Faith, healing, Love

Loneliness

Last night I couldn’t turn my mind off long enough to fall asleep. All kinds of random thoughts were coming and going, some good and some bad. Some were both, depending on how you look at it. I was feeling very lonely, which is a bit sad. Yet, I was content in knowing that this is exactly what I need. A sentence kept running through my mind, as if the words were being typed right inside my imagination. “Rejoice in your loneliness, for this is time best spent with God.” Sometimes these sentences form and I wonder if I have read them somewhere or maybe I’m a literary genius. The latter being doubtful, I googled the sentence, and it turns out there are many quotes similar and even books written about this exact thing. However, as I’ve grown closer to God, He seems to be giving me these sentences more frequently. Sentences that are mine, given to me by Him. 

I pondered that sentence for hours. How could I possibly be rejoiceful in my loneliness? I don’t handle loneliness well, I never have. But this time is different. This time, I’m crying out to God in my weak moments. I’m satisfying my boredom with bible studies and prayer, rather than the things that used to leave me feeling completely empty. I was so used to filling the void with such sinful things, which left me with nothing but shame. And now, I’m filling myself up with the word and the truth; (the things of light, which I like to call them). And I’m never left feeling broken or bruised, empty or ashamed. I feel so loved. I was told about this love, but never believed it would sustain me. I never listened to anyone who told me that I didn’t need a man, I needed Jesus. It seemed ridiculous. Now I know it to be real. My worth was always defined by men. Now I know that I am worth so much more. 

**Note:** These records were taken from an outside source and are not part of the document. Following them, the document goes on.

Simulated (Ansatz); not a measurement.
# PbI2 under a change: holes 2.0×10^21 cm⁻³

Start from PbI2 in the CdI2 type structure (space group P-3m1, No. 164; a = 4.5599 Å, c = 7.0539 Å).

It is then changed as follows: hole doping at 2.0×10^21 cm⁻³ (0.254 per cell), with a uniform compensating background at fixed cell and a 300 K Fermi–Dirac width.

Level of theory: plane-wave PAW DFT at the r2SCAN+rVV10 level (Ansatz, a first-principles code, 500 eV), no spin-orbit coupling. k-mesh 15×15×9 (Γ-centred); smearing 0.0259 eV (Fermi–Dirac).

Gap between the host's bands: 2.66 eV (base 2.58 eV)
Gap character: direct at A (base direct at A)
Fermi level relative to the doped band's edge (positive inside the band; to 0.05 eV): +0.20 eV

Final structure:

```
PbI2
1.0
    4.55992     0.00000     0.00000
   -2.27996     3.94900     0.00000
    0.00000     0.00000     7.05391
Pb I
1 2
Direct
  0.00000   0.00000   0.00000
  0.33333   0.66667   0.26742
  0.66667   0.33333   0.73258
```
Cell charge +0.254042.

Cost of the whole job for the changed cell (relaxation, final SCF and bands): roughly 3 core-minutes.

How do I know that I have worth? How do I know that I actually have immeasurable value? Without any more doubts? That’s easy. The blood of Jesus. He thought I was special enough to die for. In the most horrible pain and desperation, He was thinking of me. In agony, He cried out to His Father who loved Him so much. Yet, He knew His purpose here on earth. He knew why God sent Him to us and why Judas betrayed Him. He always had the answers and knew what was coming. He loved me more than anything else. He shed his blood for me so that I could be with Him someday, for eternity. He bore the torture and affliction because He knew that I would sin, a lot. And He wanted to insure my place in heaven. He wants my freedom. Up on the cross, He was thinking of me. I embraced all of this in my loneliness. 

My journey as a Christian has been a roller coaster. I’m on fire, once again, but now I pray more than I ever have. And I won’t stop. And when I pray, He answers. It is such an awesome gift that is available to everyone. Every single one of us, no questions asked. When I started praying, I grew frustrated because I felt as if He wasn’t listening. But the more I pray, the more clear it becomes that He hears every single word. I ask Him for answers and sometimes they come to me in a gut feeling, or else I read the answer the next day in my devotions. He always provides me with what I need, I just have to trust Him enough to ask. And I do now. The more I pray, the more I hear Him, and the more He fills my heart up with His unconditional, everlasting, overflowing love. I have learned that no obstacle is insurmountable with God. I kept asking and He kept answering and with all of my prayers, my faith blossomed. I was never too far gone. No one is. 

This is how I rejoice in my loneliness. I talk to God and I continually thank Him for He has performed miracles in my life that I cannot even fathom. When I long for human touch, I thank God for preparing my future husband for me. I ask Him to replace the temptations of this world with motivation to serve others righteously. I praise Him for all of His wonders. It’s hard to be sad when you’re filled with gratitude. I talk to Him about my dreams. I study His word. I pray that this fire inside me never burns out. I pray for forgiveness and I pray to forgive. I pray to be a source of light for anyone who feels dark. And then I pray some more. And I’m fulfilled. My heart just might burst with excitement and contentment. I truly do have all that I need. I have a special gift, available to anyone and everyone. And then I fall asleep peacefully, happily. After praising God for my loneliness.